What do Buzzards Eat?

By John Clark

From watching Buzzards in the Bredon Hill area over the past twenty years or so, I have noticed that by far the most common prey to see them carrying is rabbit - although I have occasionally seen them with a rat. During the early part of the breeding season you can often see the male displaying with a rabbit, which he sometimes passes to the female in flight. I have commonly seen them feeding on rabbit carcasses. In the early 80's, when I was putting out carrion to attract kestrels to a photographic hide, a Buzzard came regularly to feed on rabbit, rat and wood pigeon (unfortunately never when I was in the hide!). I have also watched buzzards perching on fence posts and then swooping down on small, unrecognisable prey (presumably beetles (you can sometimes find chitin in regurgitated pellets).
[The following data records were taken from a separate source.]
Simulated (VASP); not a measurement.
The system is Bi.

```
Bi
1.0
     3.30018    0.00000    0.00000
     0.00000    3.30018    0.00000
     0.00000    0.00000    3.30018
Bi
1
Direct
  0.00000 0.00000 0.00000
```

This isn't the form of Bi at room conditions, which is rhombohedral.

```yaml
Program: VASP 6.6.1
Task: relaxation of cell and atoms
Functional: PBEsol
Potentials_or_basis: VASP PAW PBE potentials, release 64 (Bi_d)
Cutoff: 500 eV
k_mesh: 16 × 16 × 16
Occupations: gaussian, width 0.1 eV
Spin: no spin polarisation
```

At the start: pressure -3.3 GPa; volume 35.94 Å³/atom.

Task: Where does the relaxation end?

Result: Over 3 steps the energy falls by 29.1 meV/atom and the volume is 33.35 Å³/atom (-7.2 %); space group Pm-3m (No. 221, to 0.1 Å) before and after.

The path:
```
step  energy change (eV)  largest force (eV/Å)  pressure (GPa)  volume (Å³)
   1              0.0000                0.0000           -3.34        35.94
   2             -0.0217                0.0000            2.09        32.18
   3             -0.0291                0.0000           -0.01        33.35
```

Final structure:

When I lived on a Scottish island there was a very high density of Buzzards and it was quite often possible to reach or to see into, their nests. A friend is carrying out a long-term study of Buzzards there - including prey items. By far the most common prey (somewhere around 80%) is rabbit - followed by rat and then various birds, including on one occasion, Red-breasted Merganser. In winter I have seen them feeding on sheep carcasses, and once on a dead seal. I once saw a Buzzard stoop from the height of around 200 ft and some 300 yds away to take a snipe in dense rushes! On another occasion, I flushed a Buzzard from its nest: it contained two young of just a few days old - plus a complete pipit or skylark nest containing three freshly-hatched young - presumably convenient 'bite-sized morsels'! At lambing time, Hooded Crows were a real problem and one year I was asked to help by shooting some of the persistent crows that were killing lambs. I hid in some rocks and shot one with my rifle at a range of about 100 yds. Realising that I had only wounded it and that it was flapping around, I was about to go and finish it off when a Buzzard appeared from nowhere, stooped on the crow and killed it, then sat on a fence post nearby. When I went back later the dead crow was not there but I cannot be sure that the Buzzard took it.

So, from my observations, I believe that Buzzards will take whatever is available but they appear to prefer rabbit to other prey. They seem most likely to seek alternative food during outbreaks of myxomatosis and during the breeding season.

And an email

Hello Harry,

While I was ploughing on Friday afternoon, 2nd of Feb, a mixed flock of around 200 Gulls arrived and started to feed on the worms. Shortly after a Buzzard appeared and also began feeding on the freshly exposed worms. The bird stayed for 3/4 of an hour, leaving at dusk. It would let the tractor approach down to 10 yards before flying of a short distance. The bird was mobbed by several Carrion Crows, and up to 13 Magpies, but didn't seem too concerned. I've forgotten to say were I was, the field is at Pepwell at Norchard farm near to the Mitre Oak. The Buzzard and the Moorhen sighting was also at Norchard, (Worc Record No.9).

All the best,
Michael Southall.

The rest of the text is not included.